When I was a child, our family often took road trips during the summer to visit the grandparents. In one way, our family was unfortunate because we didn't get to live in the same town as the grandparents. But we were fortunate in another way because both sets of grandparents lived in the same city. One trip, both sets. And now we all have our fond memories of those road trips to savor at will.
This was before the family got a little labyrinthine due to divorce and re-marriage. Then we had two new sets of grandparents for a total of four sets (I did the math for you folks who may be a little math-challenged). While two sets still lived in the same town, one new set lived all the way across the country and the other one lived about as far north from our house as the original sets lived south.
Clear as mud isn't it? Extended families make life more complex, but usually in a good way.
Anyway. We would all pack our suitcases and pile into the old Ford Sedan. My sister and I shared the backseat. Shared probably isn't the best word for what we did because invariably we'd get squirmy and irritable and the old "Mom! Her finger is on my half of the seat!!" type argument would break out. At times we did share nicely however.
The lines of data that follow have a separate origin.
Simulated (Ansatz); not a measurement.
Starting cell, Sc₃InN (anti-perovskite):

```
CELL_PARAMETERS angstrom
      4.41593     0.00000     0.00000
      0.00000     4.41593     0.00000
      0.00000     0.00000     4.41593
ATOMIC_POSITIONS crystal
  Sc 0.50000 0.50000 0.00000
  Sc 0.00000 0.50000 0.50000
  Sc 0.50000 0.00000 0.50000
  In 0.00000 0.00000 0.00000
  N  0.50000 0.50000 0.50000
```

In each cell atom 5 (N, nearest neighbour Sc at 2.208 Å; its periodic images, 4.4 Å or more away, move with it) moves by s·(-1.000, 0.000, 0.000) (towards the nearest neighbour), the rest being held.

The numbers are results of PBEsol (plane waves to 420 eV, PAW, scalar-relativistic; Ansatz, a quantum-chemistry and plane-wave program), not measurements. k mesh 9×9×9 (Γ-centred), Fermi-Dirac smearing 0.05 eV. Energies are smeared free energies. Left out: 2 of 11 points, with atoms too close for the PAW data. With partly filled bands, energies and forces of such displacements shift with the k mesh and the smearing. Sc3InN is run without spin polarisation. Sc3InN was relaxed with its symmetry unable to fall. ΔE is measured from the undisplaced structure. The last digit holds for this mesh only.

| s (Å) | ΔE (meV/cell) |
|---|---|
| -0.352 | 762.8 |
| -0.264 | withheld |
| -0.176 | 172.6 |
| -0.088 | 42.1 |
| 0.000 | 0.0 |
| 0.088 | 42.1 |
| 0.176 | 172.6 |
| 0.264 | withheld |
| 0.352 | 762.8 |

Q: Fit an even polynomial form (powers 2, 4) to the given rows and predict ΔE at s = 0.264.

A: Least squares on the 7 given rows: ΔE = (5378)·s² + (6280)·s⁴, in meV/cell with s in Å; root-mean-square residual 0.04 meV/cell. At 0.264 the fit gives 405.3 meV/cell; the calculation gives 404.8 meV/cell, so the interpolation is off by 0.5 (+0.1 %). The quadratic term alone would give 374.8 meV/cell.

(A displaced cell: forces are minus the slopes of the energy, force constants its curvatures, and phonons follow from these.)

It was a two day trip from Alexandria to Montgomery, Alabama. I have no real memories of staying at hotels, but I know we did. It was during one of those trips when I fixated on the difference between a hotel and a motel. For some reason I was convinced that hotels had bathrooms while motels did not. I know better now.
We had a list of Ten Rules for Family Car Trips that were rigidly enforced. I distinctly remember there being ten rules, but I can only remember what three of them were. So maybe it was only these three that were rigidly enforced and the other seven were fluff.
Rule Number One: Nothing on the back shelf
Children usually need lots of entertainment on road trips. My sister and I were no exception. So while we were allowed to bring pretty much whatever we wanted to bring, we were required to keep it within certain parameters. The back shelf of the car was out of bounds for storage.
Rule Number Three: Everyone must use the bathroom immediately before getting in the car
Obvious reason for that rule. The rule was enforced for the dog too.
Rule Number Five: No asking "When are we going to get there?"
Or any other form of a question that requires the same type of answer. For instance "How much longer?" or "Can we get out of the car soon?" Again, obvious need. Because children can be impatient like that. And what parent wants to hear that question over and over again, particularly when there are at least 15 more hours of highway ahead?
As an adult when embarking on road trips with family or friends, I only invoke Rule Number Three. Not that it helps when traveling with my sister SK. Once in not too distant yet not too recent times, we were road tripping together to New Jersey for Christmas at Cathy's, my step-sister from my father's side. We were in separate automobiles. This was during the time SK lived nearby in Maryland. She was in her auto and we were in ours. Cosine and Detail and The Boy and me. So we set off on that bright clear December morning, full of excitement and anticipatory pleasure at spending the holidays with our father and extended family.
This was before the age of common cell phones. So we had devised a simple communication system. If one or the other of us needed to stop for whatever reason, the driver would simply flash their headlights to inform the other car. Simple. Effective. Communicative. However I was totally totally taken aback when, before we had even reached Baltimore, SK was frantically flashing her headlights for a break. A potty break as it turned out.
Bear in mind that Baltimore is about an hour from where our trip originated. One hour. 60 minutes. 3,600 seconds. One short little hour. I was just getting into my driving groove. When I pulled over into the rest stop, my irritation at stopping so soon into our travels was evidently more than apparent. SK held up a large water bottle, like a two-liter size, and announced she consumed the whole thing. Which is why she had to pee. And would have to pee again in the not-too-distant-future. Argh.
I contemplated adding a new rule. Rule Number 3A. No drinking water. Or if one must have water, no swallowing.
Instead I just became resigned to expect frequent stops. So my sister could pee. Again. It was the humanitarian thing to do after all.
On our recent trip to Rehoboth, SK was again caravaning with us in a separate automobile because she unfortunately had to depart two days earlier than the rest of us. We all have cell phones now. Communication by flashing lights was rendered obsolete. Progress I guess. We had just reached the slow traffic approaching the Bay Bridge. Bumper to bumper. Creeping. Not unexpected. We'd been on the road, oh, maybe an hour. My cell phone rang.
Ayup. SK needed to pee. Bless her heart. (There's a joke there but you don't know it because I haven't shared it with you. Just go with the flow. Bless your heart.)
So we worked our way over three lanes of bumper-to-bumper traffic and pulled into the Wawa. Again, my irritation was evidently apparent even though I really really tried to conceal it. Guess I still have some work to do in that area. While we were there, we got coffee and doughnuts just because. One box of powdered doughnettes for SK and one box for Wendy and me. And no, we didn't empty the boxes. There were plenty left over to share with others at the beach.
Life's really too short to begrudge a potty stop to my sister. Did a time schedule really matter that much? We were on vacation after all.